Overflow
READ
There is a difference between forgiveness as an obligation and forgiveness as an overflow. Obligation feels like a demand — something imposed on you from the outside, a standard you are required to meet whether you feel it or not. Overflow feels like something different entirely. It is what happens when you have received so much of something that it naturally, organically begins to spill into everything around you. You are not forcing it. You are not white-knuckling your way through it. It is simply what comes out of a person who has been genuinely, deeply filled.

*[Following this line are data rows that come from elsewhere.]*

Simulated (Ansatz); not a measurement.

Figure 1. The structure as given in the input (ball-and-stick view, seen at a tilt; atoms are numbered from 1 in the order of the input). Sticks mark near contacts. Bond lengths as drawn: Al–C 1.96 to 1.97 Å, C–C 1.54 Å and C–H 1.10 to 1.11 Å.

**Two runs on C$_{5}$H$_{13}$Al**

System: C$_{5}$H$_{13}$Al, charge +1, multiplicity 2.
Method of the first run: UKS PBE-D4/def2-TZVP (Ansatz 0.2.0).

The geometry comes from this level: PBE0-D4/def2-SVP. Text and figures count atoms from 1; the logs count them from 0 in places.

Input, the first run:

That is the picture Paul is painting in Colossians 3. He is not issuing a cold command to forgive people you would rather not forgive. He is describing what a community looks like when it is living from the inside out — when the grace that has been received becomes the grace that is given, when the forgiveness that has been experienced becomes the forgiveness that is extended.
Take a moment to read Colossians 3:13:
"Bear with each other and forgive one another if any of you has a grievance against someone. Forgive as the Lord forgave you."
REFLECT
Those last four words are the hinge everything else swings on: as the Lord forgave you. Not as much as you feel like forgiving. Not to the degree that the other person deserves it. Not in proportion to how well their apology was delivered or how much remorse they showed. As the Lord forgave you. Completely. Freely. Before you earned it. While you were still in the wrong.
That is an extraordinarily high standard — until you realize that Paul is not asking you to conjure it from scratch. He is asking you to pass on what you have already received. The source of the forgiveness you are called to extend is not your own reservoir of patience or goodwill. Those run dry quickly, especially when the offense is deep or the relationship is strained. The source is the inexhaustible forgiveness of God that has already been poured into you — grace that does not run out, love that does not keep a record, mercy that was new every morning long before you were capable of earning it.
This reframes the entire enterprise of forgiving others. It is not something you have to manufacture — it is something you have to let flow. The question is not can I find it within myself to forgive this person? It is am I staying connected to the source of forgiveness that has been so freely given to me? Because when we are genuinely living in the reality of what God has done for us — when we are walking daily in the awareness of our own forgiven-ness — forgiveness for others does not feel like squeezing water from a stone. It feels like what Paul says it is: an overflow.
Notice too what surrounds the call to forgive in Colossians 3. Paul clothes it in compassion, kindness, humility, gentleness, and patience — the garments of a person who knows they have been dressed by grace. These are not qualities you put on by sheer willpower. They are qualities that grow naturally in a person who is regularly returning to the mercy of God and letting it shape the way they see and treat others.
A community built on this kind of forgiveness is not a community of people who never hurt each other. It is a community of people who have somewhere to bring the hurt when it happens — people who know what it is to be forgiven and who, because of that knowing, are willing to be the kind of person who forgives. That is the community the Gospel creates. And it begins not with trying harder, but with receiving more deeply.
RESPOND
Take a moment to process what God might be leading you to do in light of what you read.
Do you tend to experience forgiving others as an obligation or an overflow? What does that tell you about how fully you are receiving and living in God's forgiveness toward you?
Paul says to forgive as the Lord forgave you. What are the specific qualities of how God forgave you — completely, freely, without condition — and which of those qualities is hardest for you to extend to others?
REST
Take a moment to rest in God’s presence and consider one thing you can take away from your time reading, then close your devotional experience by praying:
Lord, I cannot manufacture the kind of forgiveness You are asking me to extend — but I don't have to, because You have already given it to me in full. Today, let me receive Your forgiveness more deeply, so that what overflows from my life toward others is not obligation or duty, but the genuine, unhurried grace that You have so freely poured out on me. Make me a person of overflow. Amen.